Mellanox catastrophic error recovery after device reset doesn't work and
in fact leads to unusable node for IB network since the HCA's ports
go down. At times hard reset is needed to get the system rebooted
which is a real problem in production environment. Once the
network outage detected, unreachable node gets evicted and rebooted
on engineered system using reboot. So hanged reboot command is
problematic. So the idea is let the kernel panic which can recover
system on its own with necessary logs captured. There was a debate
on whether to use panic or machine restart, but it was agreed to use
panic instead of silent reboot since thats the preferred option.
There is Mellanox case open to investigate this issue. As such this
is a rare case scenario and even if the issue is fixed, it is expected
to avoid leading to catas error case. This panic is limited to
only error case.
Reviewed-by: Yuval Shaia <yuval.shaia@oracle.com>
Reviewed-by: Mukesh Kacker <mukesh.kacker@oracle.com>
Signed-off-by: Santosh Shilimkar <santosh.shilimkar@oracle.com>
Orabug:
25873690
This is a change taken from QU2, it is not upstream.
(cherry picked from commit
271d694b34bd22e5632eaad41ea1d9a47f1bde3a)

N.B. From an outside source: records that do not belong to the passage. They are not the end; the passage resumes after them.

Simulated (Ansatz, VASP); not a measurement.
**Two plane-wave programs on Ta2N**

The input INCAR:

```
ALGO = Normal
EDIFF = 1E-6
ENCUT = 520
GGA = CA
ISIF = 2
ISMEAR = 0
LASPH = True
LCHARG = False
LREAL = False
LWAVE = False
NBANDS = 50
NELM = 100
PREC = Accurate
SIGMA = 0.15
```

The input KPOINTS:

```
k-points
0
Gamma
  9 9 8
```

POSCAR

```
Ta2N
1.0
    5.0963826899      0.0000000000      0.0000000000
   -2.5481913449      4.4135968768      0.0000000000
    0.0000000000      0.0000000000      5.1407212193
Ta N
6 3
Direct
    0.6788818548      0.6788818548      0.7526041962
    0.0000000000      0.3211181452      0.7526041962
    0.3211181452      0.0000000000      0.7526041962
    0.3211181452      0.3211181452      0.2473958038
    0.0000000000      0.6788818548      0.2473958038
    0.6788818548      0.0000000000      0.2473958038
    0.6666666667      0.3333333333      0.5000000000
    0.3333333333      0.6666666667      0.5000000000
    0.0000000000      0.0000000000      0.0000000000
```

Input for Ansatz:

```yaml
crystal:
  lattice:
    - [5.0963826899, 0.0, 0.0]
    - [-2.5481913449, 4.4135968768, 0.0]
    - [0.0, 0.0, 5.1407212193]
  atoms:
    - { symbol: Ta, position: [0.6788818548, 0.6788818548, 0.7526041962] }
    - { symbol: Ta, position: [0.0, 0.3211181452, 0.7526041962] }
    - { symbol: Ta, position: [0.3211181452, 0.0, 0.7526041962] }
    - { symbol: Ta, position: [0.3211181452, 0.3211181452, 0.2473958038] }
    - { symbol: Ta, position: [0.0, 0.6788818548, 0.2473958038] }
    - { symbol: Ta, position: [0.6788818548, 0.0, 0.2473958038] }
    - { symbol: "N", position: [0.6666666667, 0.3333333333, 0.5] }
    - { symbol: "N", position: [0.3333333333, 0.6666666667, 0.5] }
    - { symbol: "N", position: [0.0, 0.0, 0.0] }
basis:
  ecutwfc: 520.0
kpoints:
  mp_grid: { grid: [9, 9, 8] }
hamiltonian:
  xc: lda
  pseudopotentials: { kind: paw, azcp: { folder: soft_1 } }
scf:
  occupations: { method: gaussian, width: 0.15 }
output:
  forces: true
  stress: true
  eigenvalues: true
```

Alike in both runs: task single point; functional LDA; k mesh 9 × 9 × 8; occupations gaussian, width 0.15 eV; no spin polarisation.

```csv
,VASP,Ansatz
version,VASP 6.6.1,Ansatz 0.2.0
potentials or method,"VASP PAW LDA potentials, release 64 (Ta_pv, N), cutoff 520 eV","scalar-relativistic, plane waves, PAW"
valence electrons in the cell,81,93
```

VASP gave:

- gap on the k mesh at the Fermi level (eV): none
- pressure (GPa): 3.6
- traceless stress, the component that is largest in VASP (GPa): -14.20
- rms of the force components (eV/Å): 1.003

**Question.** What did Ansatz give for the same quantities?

Signed-off-by: Jack Vogel <jack.vogel@oracle.com>
mlx4_err(dev, "device was reset successfully\n");
mutex_unlock(&persist->device_state_mutex);
+ /* Mellanox device reset and recovery has never worked and
+ * in fact ends up hanging the system which needs a hard reboot
+ * of the system. Instead of waiting for recovery which never
+ * going to happen, just panic the system so that it can capture
+ * all the necessary logs/vmcore and let the node graceful shutdown.
+ */
+ panic("MLX4 device reset due to unrecoverable catastrophic failure\n");
+
/* At that step HW was already reset, now notify clients */
mlx4_dispatch_event(dev, MLX4_DEV_EVENT_CATASTROPHIC_ERROR, 0);
mlx4_cmd_wake_completions(dev);